Re: Should Spark 4.x use Java modules (those you define with module-info.java sources)?

Posted by Sean Owen <sr...@gmail.com>.
I am not sure we can control that - the Scala _x.y suffix has particular
meaning in the Scala ecosystem for artifacts and thus the naming of .jar
files. And we need to work with the Scala ecosystem.

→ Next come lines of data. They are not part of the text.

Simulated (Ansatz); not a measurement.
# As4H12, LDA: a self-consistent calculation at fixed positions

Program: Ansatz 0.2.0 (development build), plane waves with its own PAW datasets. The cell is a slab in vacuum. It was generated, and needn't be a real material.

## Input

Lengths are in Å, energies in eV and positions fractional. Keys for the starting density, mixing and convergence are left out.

What can't handle these files, Spring Boot? does it somehow assume the .jar
file name relates to Java modules?

By the by, Spark 4 is already moving to the jakarta.* packages for similar
reasons.

I don't think Spark does or can really leverage Java modules. It started
waaay before that and expect that it has some structural issues that are
incompatible with Java modules, like multiple places declaring code in the
same Java package.

As in all things, if there's a change that doesn't harm anything else and
helps support for Java modules, sure, suggest it. If it has the conflicts I
think it will, probably not possible and not really a goal I think.


On Sun, Dec 3, 2023 at 11:30 AM Marc Le Bihan <ml...@gmail.com> wrote:

> Hello,
>
>     Last month, I've attempted the experience of upgrading my Spring-Boot
> 2 Java project, that relies heavily on Spark 3.4.2, to Spring-Boot 3. It
> didn't succeed yet, but was informative.
>
>     Spring-Boot 2 → 3 means especially javax.* becoming jakarka.* :
> javax.activation, javax.ws.rs, javax.persistence, javax.validation,
> javax.servlet... all of these have to change their packages and
> dependencies.
>     Apart of that, they were some trouble with ANTLR 4 against ANTLR 3,
> and few things with SFL4 and Log4J.
>
>     It was not easy, and I guessed that going into modules could be a key.
> But when I'm near the Spark submodules of my project, it fail with messages
> such as:
>         package org.apache.spark.sql.types is declared in the unnamed
> module, but module fr.ecoemploi.outbound.spark.core does not read it
>
>     But I can't handle the spark dependencies easily, because they have an
> "invalid name" for Java. It's a matter that it doesn't want the "_" that is
> in the "_2.13" suffix of the jars.
>         [WARNING] Can't extract module name from
> breeze-macros_2.13-2.1.0.jar: breeze.macros.2.13: Invalid module name: '2'
> is not a Java identifier
>         [WARNING] Can't extract module name from
> spark-tags_2.13-3.4.2.jar: spark.tags.2.13: Invalid module name: '2' is not
> a Java identifier
>         [WARNING] Can't extract module name from
> spark-unsafe_2.13-3.4.2.jar: spark.unsafe.2.13: Invalid module name: '2' is
> not a Java identifier
>         [WARNING] Can't extract module name from
> spark-mllib_2.13-3.4.2.jar: spark.mllib.2.13: Invalid module name: '2' is
> not a Java identifier
>         [... around 30 ...]
>
>     I think that changing the naming pattern of the Spark jars for the 4.x
> could be a good idea,
>     but beyond that, what about attempting to integrate Spark into
> modules, it's submodules defining module-info.java?
>
>     Is it something that you think that [must | should | might | should
> not | must not] be done?
>
> Regards,
>
> Marc Le Bihan
>